MODELING MULTIPLE VEHICLE OCCUPANT INJURY SEVERITY:

A COPULA-BASED MULTIVARIATE APPROACH

Naveen Eluru

The University of Texas at Austin

Dept of Civil, Architectural & Environmental Engineering

1 University Station C1761, Austin TX 78712-0278

Phone: 512-471-4535, Fax: 512-475-8744

E-mail:

Rajesh Paleti

The University of Texas at Austin

Dept of Civil, Architectural & Environmental Engineering

1 University Station C1761, Austin TX 78712-0278

Phone: 512-471-4535, Fax: 512-475-8744

E-mail:

Ram M. Pendyala

Arizona State University

School of Sustainable Engineering and the Built Environment

Room ECG252, Tempe, AZ 85287-5306

Tel: (480) 727-9164; Fax: (480) 965-0557

Email:

Chandra R. Bhat (corresponding author)

The University of Texas at Austin

Dept of Civil, Architectural & Environmental Engineering

1 University Station C1761, Austin TX 78712-0278

Phone: 512-471-4535, Fax: 512-475-8744

E-mail:

July 2009

Revised November 2009

Eluru, Paleti, Pendyala, and Bhat

ABSTRACT

Previous research in crash injury severity analysis has largely focused on level of injury severity sustained by the driver of the vehicle or the most severely injured occupant of the vehicle. While such studies are undoubtedly useful, they do not provide a comprehensive picture of the injury profile of all vehicular occupants in crash-involved vehicles. This limits the ability to devise safety measures that enhance the safety and reduce the injury severity associated with all vehicular occupants. Moreover, such studies ignore the possible presence of correlated unobserved factors that may simultaneously influence and impact the injury severity levels of multiple occupants in the vehicle. This paper aims to fill this gap by presenting a simultaneous model of injury severity that can be applied to crashes involving any number of occupants. A copula-based methodology, that can be effectively used to estimate such complex model systems, is presented and applied to a data set of crashes drawn from the 2007 General Estimates System (GES) in the United States. The model estimation results provide strong evidence of the presence of correlated unobserved factors that affect injury severity levels among vehicle occupants. The correlation exhibits heterogeneity across vehicle types with greater level of inter-occupant dependency in heavier sport utility vehicles and pickup trucks. The study also sheds light on how numerous exogenous factors including occupant characteristics, vehicle characteristics, environmental factors, roadway attributes, and crash characteristics affect injury severity levels of occupants in different seat positions. The findings confirm that rear seat passengers are less vulnerable to severe injuries than front row passengers pointing to the need to enhance vehicular design features that promote front row occupant safety.
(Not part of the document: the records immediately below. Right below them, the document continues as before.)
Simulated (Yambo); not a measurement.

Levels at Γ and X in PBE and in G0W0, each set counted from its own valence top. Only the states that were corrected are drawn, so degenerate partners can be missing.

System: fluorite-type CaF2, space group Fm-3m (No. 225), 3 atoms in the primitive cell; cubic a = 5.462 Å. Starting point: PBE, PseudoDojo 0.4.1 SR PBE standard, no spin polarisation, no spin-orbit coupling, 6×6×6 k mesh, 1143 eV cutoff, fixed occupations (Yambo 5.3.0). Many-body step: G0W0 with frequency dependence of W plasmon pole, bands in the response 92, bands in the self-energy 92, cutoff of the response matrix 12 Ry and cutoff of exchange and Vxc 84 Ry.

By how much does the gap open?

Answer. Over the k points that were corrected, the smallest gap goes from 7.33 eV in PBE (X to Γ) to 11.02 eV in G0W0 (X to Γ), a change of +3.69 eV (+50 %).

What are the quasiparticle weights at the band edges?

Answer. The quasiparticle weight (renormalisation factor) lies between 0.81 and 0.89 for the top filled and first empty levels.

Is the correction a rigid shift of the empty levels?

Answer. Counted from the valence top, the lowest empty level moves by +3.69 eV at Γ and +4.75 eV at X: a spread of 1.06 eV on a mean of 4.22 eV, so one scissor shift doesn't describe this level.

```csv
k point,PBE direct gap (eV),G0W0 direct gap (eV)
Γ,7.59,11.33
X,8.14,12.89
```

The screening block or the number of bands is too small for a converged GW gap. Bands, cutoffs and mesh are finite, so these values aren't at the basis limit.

Keywords: statistical methodology, copula-based approach, simultaneous equations model, injury severity modeling, vehicle crash analysis

Eluru, Paleti, Pendyala, and Bhat 2

1.  INTRODUCTION

The Global Status Report on Road Safety published recently by the World Health Organization (1) paints a grim picture of safety statistics on the world’s highways. Using data derived from a 2008 survey of 178 countries around the world, the report notes that nearly 1.3 million people are killed and between 20 and 50 million people get injured every year around the globe in roadway crashes. The estimated cost of highway crashes to governments worldwide is estimated to be 518 billion US dollars. In the United States, about 40,000 fatalities and 2.3 million injuries occur on the nation’s highways every year (2). While the World Health Organization (WHO) notes that enforcement of traffic rules, strict licensing standards, enhanced driver training, and community safety education campaigns would enhance roadway safety, it also identifies the need for a greater understanding of crash causation, injury severity, and risky road user behavior as one of the keys to reducing roadway fatalities and injuries. This paper aims to directly address this need by identifying both observed and unobserved factors that contribute to injury severity of multiple occupants in a vehicle, a topic that hitherto has received little attention in the literature.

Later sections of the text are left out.